Author: James Turner

Publisher: Princeton University Press

ISBN: 978-0-691-14564-8

The fluent and highly accessible way in which James Turner, Cavanaugh Professor of Humanities at the University of Notre Dame, recounts the evolution of the science of philology makes for relatively easy reading, which is especially exceptional when one considers the complexity of the subject matter of this 550-page book.

Attention-grabbing from the start, Professor Turner begins his prologue by discussing a highly apposite adage of the leading humanistic scholar, Erasmus of Rotterdam, namely: “The fox knows many things, but the hedgehog [knows] one big thing.” He explains the importance and relevance of the adage to a central issue of this work: whether humanistic scholarship in the West consists of many disciplines, or just one overarching discipline. Clearly, Turner is a dab hand at unpacking multidimensional and intertwined concepts that might otherwise leave the reader floundering in the midst of an academic maze.

His competence and ease in exploring a subject to which he has devoted much of his own academic career instils a sense of trust in the reader that this is an expert who is not only on intimate terms with his material, but who is also vitally concerned with conveying his understanding of the matter to his readers, no matter how new they are to the field. While in no way being condescending towards his audience, Turner explains even the most fundamental of ideas and practices in a pragmatic and fulsome way that gives heart and feeling to Philology: The Forgotten Origins of the Modern Humanities. Making no undue assumptions as to the pre-existing level of understanding among his audience, he animates and informs all aspects of the evolution of philology, leaving no stone unturned in his portrayal of the history of the discipline, from the time of the ancient Greeks to the modern day.

Turner has a delightful sense of humor—he manifests none of the academic stuffiness that is typically associated with the science of philology, and is, in fact, prone to take the mickey out of pedantic claptrap. For instance, he personifies the appearance of philology in academic circles in Northern America and the British Isles as tottering “along with arthritic creakiness. One would not be startled to see its gaunt torso clad in a frock coat.” The author traces the development of the science from its once “chic” and “dashing” form to its present state of apparent decrepitude with the ease and fluency of a skilled rhetorician who is a master of his art.

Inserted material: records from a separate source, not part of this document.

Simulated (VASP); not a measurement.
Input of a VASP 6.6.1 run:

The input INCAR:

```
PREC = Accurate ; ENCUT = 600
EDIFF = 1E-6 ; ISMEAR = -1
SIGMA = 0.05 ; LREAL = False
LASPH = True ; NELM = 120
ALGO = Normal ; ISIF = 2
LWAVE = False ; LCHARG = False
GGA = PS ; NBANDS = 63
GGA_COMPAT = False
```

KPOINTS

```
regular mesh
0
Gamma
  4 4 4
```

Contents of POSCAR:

He shows how, from philology’s once all-embracing encompassment of the study of all language and languages, as well as of all texts, the seeming deterioration of the discipline into its present attenuated state came about through its birthing of the many disciplines that currently comprise not only the humanities, but also the social sciences. By giving rise to a plethora of children, as many parents have done since time immemorial, it can clearly be seen to have sacrificed some of its own integrity so that it could give life to a host of new entities, each strong and growing by leaps and bounds in its own right.

In addition to the present volume, Professor Turner has also authored The Liberal Education of Charles Eliot Norton and Religion Enters the Academy, as well as coauthored The Sacred and the Secular University. He is well-known for the depth of his professional insight and for the fluency and accessibility of his writing, of which the present volume is yet another memorable instance.